Why are there two formulas for the sample variance?

3.4k Views Asked by At

I'm using an introductory statistics textbook and it mentioned these two formulas for the sample variance:

$s^2 = \frac{\sum(x - \bar{x})^2}{n - 1}$

and

$s^2 = \frac{\sum{}x^2 - \frac{(\sum{}x)^2}{n}}{n-1}$

Can someone explain why this is?

3

There are 3 best solutions below

0
On BEST ANSWER

There is a general "translation" formula,$$\sum(x-a)^2=\sum x^2-2a\sum x+\sum a^2=\sum x^2-2na\overline x+na^2.$$

Now with $a=\overline x$,

$$\sum(x-\overline x)^2=\sum x^2-n\overline x^2.$$

0
On

The two formulas are equivalent: $$\sum(x-\bar x)^2=\sum(x^2-2x\bar x+(\bar x)^2)=\sum x^2-2\bar x\sum x+(\bar x)^2\sum 1$$ We can now use $\sum 1=n$ and $\bar x=\frac 1n \sum x$ to get $$\sum x^2-2\bar x n\bar x+(\bar x)^2 n=\sum x^2-n(\bar x)^2=\sum x^2-\frac 1n(\sum x)^2$$

0
On

They are the same, after you apply a few basic algebra rules. Notice that both formulas are fractions with $n-1$ as denominator, so let's focus on the enumerators:

$$\sum_{i=1}^n(x_i-\bar{x})^2 = \sum_{i=1}^n(x_i^2-2x_i\bar{x}+\bar{x}^2)=\sum_{i=1}^nx_i^2 -\sum_{i=1}^n(2x_i\bar{x})+\sum_{i=1}^n\bar{x}^2$$

In the middle sum, the part $2\bar{x}$ is a constant, it doesn't change with $i$, so can be put before the sum. The latter sum has $n$ times the same number, so we get

$$\sum_{i=1}^nx_i^2 -\sum_{i=1}^n(2x_i\bar{x})+\sum_{i=1}^n\bar{x}^2 = \sum_{i=1}^nx_i^2 -2\bar{x}\sum_{i=1}^nx_i+n\bar{x}^2$$

Now is a good time to remember the definiton of $\bar{x}$ (the arithmetic mean/average of the sample): $$\bar{x} = \frac{\sum_{i=1}^nx_i}n$$

and put this into our formula:

$$ \begin{eqnarray} \sum_{i=1}^nx_i^2 -2\bar{x}\sum_{i=1}^nx_i+n\bar{x}^2 & = & \sum_{i=1}^nx_i^2 -2\frac{\sum_{i=1}^nx_i}n\sum_{i=1}^nx_i+n\left(\frac{\sum_{i=1}^nx_i}n\right)^2\\ & = &\sum_{i=1}^nx_i^2 -\frac2n \left(\sum_{i=1}^nx_i\right)^2 +\frac1n\left(\sum_{i=1}^nx_i\right)^2\\ & = & \sum_{i=1}^nx_i^2 -\frac1n \left(\sum_{i=1}^nx_i\right)^2 \\ \end{eqnarray} $$

Now, at the end, we have the enumerator of the second formula you gave!

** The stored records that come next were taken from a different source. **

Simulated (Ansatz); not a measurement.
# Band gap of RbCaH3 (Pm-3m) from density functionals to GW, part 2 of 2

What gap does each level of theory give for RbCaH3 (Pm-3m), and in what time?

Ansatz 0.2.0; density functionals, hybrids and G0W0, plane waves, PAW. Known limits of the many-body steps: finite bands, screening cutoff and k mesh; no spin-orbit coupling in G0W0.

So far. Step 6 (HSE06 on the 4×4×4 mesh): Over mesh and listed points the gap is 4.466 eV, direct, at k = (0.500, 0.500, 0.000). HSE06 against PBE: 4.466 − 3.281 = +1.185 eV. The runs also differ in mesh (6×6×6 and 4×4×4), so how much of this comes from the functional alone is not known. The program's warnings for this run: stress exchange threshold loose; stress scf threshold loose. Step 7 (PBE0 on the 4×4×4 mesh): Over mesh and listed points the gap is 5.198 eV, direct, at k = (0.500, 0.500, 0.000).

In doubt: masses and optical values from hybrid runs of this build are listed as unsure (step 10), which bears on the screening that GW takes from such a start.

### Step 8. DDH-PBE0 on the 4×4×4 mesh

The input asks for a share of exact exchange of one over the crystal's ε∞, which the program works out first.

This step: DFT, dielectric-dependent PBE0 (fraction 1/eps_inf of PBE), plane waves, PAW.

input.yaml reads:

Both formulas are useful at different times. The first shows the relation to variance of a random variable, which is defined very similiarly (but with $n$ as denominator). The second is useful for actually calculating the sample variance without needing to go calculate the avergae $\bar{x}$ first.